WHEN increased defaults in subprime mortgages began crushing mortgage-linked securities last summer, several credit markets and many firms that play substantial roles in those markets were sideswiped because of a rapid loss of faith in the value of the products.

Two large Bear Stearns hedge funds collapsed because of bad subprime mortgage bets. The losses were amplified by a hefty dollop of borrowed money that was used to try to juice returns in one of the funds.

All around the Street, dealers were having trouble moving exotic securities linked to subprime mortgages, particularly collateralized debt obligations, which were backed by pools of bonds. Within days, the once-booming and actively traded C.D.O. market — which in three short years had seen issues triple in size, to $486 billion — ground to a halt.

Jeremy Grantham, chairman and chief investment strategist at GMO, a Boston investment firm, said: “When we had the shot across the bow and people realized something was going wrong with subprime, I said: ‘Treat this as a dress rehearsal. Stress-test your portfolios because the next time or the time after, the shot won’t be across the bow.’ ”

In the fall, the Treasury Department and several Wall Street banks scrambled to try to put together a bailout plan to save up to $80 billion in troubled securities. The bailout fell apart, quickly replaced by another aimed at major bond guarantors. That crisis was averted after the guarantors raised fresh capital.

Yet each near miss brought with it growing fears that the stakes were growing bigger and the risks more dangerous. Wall Street banks, as well as banks abroad, took billions of dollars in write-downs, and the chiefs of UBS, Merrill Lynch and Citigroup were all ousted because of huge losses.

“It was like watching a slow-motion train wreck,” Mr. Grantham says. “After all of the write-downs at the banks in June, July and August, we were in a full-fledged credit crisis with C.E.O.’s of top banks running around like headless chickens. And the U.S. equity market’s peak in October? What sort of denial were they in?”

Finally, last week, with Wall Street about to take a direct hit, the Fed stepped in and bailed out Bear Stearns.

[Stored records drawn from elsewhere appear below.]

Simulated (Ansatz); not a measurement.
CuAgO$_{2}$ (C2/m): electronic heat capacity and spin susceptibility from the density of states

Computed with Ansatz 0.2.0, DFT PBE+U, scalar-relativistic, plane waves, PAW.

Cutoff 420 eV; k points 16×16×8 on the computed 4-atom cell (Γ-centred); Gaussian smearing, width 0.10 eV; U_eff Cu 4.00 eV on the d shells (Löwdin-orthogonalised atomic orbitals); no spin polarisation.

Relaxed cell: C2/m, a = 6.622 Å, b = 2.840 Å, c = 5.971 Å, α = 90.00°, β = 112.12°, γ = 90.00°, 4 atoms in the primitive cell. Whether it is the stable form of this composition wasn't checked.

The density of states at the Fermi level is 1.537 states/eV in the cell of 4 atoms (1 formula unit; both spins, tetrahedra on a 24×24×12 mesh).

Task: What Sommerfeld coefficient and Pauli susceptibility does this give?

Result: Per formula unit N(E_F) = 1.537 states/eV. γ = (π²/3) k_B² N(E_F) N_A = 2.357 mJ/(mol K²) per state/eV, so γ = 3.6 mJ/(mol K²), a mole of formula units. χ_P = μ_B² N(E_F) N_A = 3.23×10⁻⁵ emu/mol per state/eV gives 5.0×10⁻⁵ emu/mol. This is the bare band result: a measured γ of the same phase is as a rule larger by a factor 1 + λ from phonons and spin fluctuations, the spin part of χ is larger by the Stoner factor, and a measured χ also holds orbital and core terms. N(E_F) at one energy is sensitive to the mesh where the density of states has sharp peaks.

It remains unclear, exactly, what doomsday scenario Federal Reserve officials consider themselves to have averted. Some on Wall Street say the fear was that a collapse of Bear could take other banks, including possibly Lehman Brothers or Merrill Lynch, with it. Others say the concern was that Bear, which held $30 billion in mortgage-related assets, would cause further deterioration in that beleaguered market.

Still others say the primary reason the Fed moved so quickly was to divert an even bigger crisis: a meltdown in an arcane yet huge market known as credit default swaps. Like C.D.O.’s, which few outside of Wall Street had ever heard about before last summer, the credit default swaps market is conducted entirely behind the scenes and is not regulated.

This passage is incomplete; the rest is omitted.